Manuscript order Greg's Malone Society Reprint order
3a (Scene 1) 3a (Scene 1)
3b (Scene 1, Scene 2) 3b (Scene 1, Scene 2)
4a (Scene 2) 4a (Scene 2)
4b (Scene 2) 4b (Scene 2)
5a (Scene 3) 5a (Scene 3)
5b (Scene 3, Scene 4) 5b (Scene 3, Scene 4)
6a (Addition 1 Scene 13) 10a (Scene 6)
6b blank 10b (Scene 6, Scene 7)
7a (Addition 2 Scene 4) 11a (Scene 7)
7b (Addition 2 Scene 5, Scene 6) 11b (Scene 7, Scene 8)
8a (Addition 2 Scene 6) 14a (Scene 8)
8b (Addition 2 Scene 6) 14b (Scene 9)
9a (Addition 2 Scene 6) 15a (Scene 9)
9b blank 15b (Scene 9)
10a (Scene 6) 17a (Scene 9, Scene 10)
10b (Scene 6, Scene 7) 17b (Scene 10)
11a (Scene 7) 18a (Scene 10, Scene 11)
11b (Scene 7, Scene 8) 18b (Scene 11, Scene 12, Scene 13)
11*a blank 19a (Scene 13, Scene 13)
11*b (Additional 3 Scene 8) 19b (Scene 13)
12a (Addition 4 Scene 8) 20a (Scene 13, Scene 14)
12b (Addition 4 Scene 8) 20b (Scene 15, Scene 16)
13a (Addition 4 Scene 8) 21a (Scene 16)
13b (Addition 4 Scene 8) 21b (Scene 16, Scene 17)
13*a (Addition 5 Scene 9) 22a (Scene 17)
13*b blank 22b blank
14a (Scene 8) 6a (Addition 1 Scene 13)
14b (Scene 9) 6b blank
15a (Scene 9) 7a (Addition 2 Scene 4)
15b (Scene 9) 7b (Addition 2 Scene 5, Scene 6)
16a (Addition 6 Scene 9) 8a (Addition 2 Scene 6)
16b (Addition 6 Scene 9) 8b (Addition 2 Scene 6)
17a (Scene 9, Scene 10) 9a (Addition 2 Scene 6)
17b (Scene 10) 9b blank
18a (Scene 10, Scene 11) 11*a blank
18b (Scene 11, Scene 12, Scene 13) 11*b (Addition 3 Scene 8)
19a (Scene 13, Scene 13) 12a (Addition 4 Scene 8)
19b (Scene 13) 12b (Addition 4 Scene 8)
20a (Scene 13, Scene 14) 13a (Addition 4 Scene 8)
20b (Scene 15, Scene 16) 13b (Addition 4 Scene 8)
21a (Scene 16) 13*a (Addition 5 Scene 9)
21b (Scene 16, Scene 17) 13*b blank
22a (Scene 17) 16a (Addition 6 Scene 9)
22b blank 16b (Addition 6 Scene 9)

Table One. The order of the leaves in British Library manuscript Harley 7368 (in the first column) and the order of presentation of the same material in W. W. Greg's Malone Society Reprint of the play (in the second column). The scene numbers are Greg's and strikethrough represents substantial blocks of lines deleted in the manuscript. Smaller deletions are not recorded.
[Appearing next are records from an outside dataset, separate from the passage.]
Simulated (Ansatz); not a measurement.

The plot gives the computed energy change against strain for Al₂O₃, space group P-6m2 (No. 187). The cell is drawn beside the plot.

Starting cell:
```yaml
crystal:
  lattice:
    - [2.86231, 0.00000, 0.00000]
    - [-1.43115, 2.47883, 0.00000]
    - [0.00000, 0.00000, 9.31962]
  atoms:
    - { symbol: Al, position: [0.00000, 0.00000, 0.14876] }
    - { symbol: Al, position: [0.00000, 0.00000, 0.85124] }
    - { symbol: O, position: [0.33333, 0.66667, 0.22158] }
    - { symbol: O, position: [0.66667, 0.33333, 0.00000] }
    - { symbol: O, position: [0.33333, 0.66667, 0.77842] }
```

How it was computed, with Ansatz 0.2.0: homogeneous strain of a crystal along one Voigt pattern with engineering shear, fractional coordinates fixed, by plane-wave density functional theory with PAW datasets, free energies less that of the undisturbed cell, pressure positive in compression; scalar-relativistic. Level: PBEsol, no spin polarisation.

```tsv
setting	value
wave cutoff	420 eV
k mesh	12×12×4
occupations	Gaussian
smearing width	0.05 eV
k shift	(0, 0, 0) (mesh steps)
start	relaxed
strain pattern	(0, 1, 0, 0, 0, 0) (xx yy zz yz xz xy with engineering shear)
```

    For an XML-encoded edition of Sir Thomas More, Greg's Malone Society Reprint provides a accurate transcription of the base text that can be conveniently screen-scraped in digital form from the ProQuest online database One Literature (formerly called Literature Online). But as can be seen from Table One, Greg's reordering of the leaves in putting all the Additions at the end takes the reader further from the physical order of the manuscript and also further from the dramatic order. That is, with the exception of the obviously misplaced folio 6, the order of the scenes in the manuscript is dramatically correct as a representation of the later state of the play, after the Additions were written and sutured onto the earlier state. Greg reported a "gap" in the manuscript between folios 5 and 10 and another between folios 11 and 14 (Greg 1911, v), but he meant only that after removing the leaves containing the Additions -- folios 6, 7, 8, 9, 11*, 12, 13, 13*, and 16 -- what remains does not read as a complete play. Hence, Greg decided, the manuscript must once have contained leaves that are no longer there. The obvious inference is that the process of revision that created the Additions involved the removal of whole leaves containing material superseded by the writing in the Additions. This impression is enhanced by the presence of manuscript pages in which whole speeches marked for deletion convey approximately the same dramatic events (with different phrasing) as speeches in the Additions. This is most clearly seen in folio 5b's deleted version of the start of Scene 4 (the insurrection gathering head) and folio 7a's version of Scene 4 that replaced it.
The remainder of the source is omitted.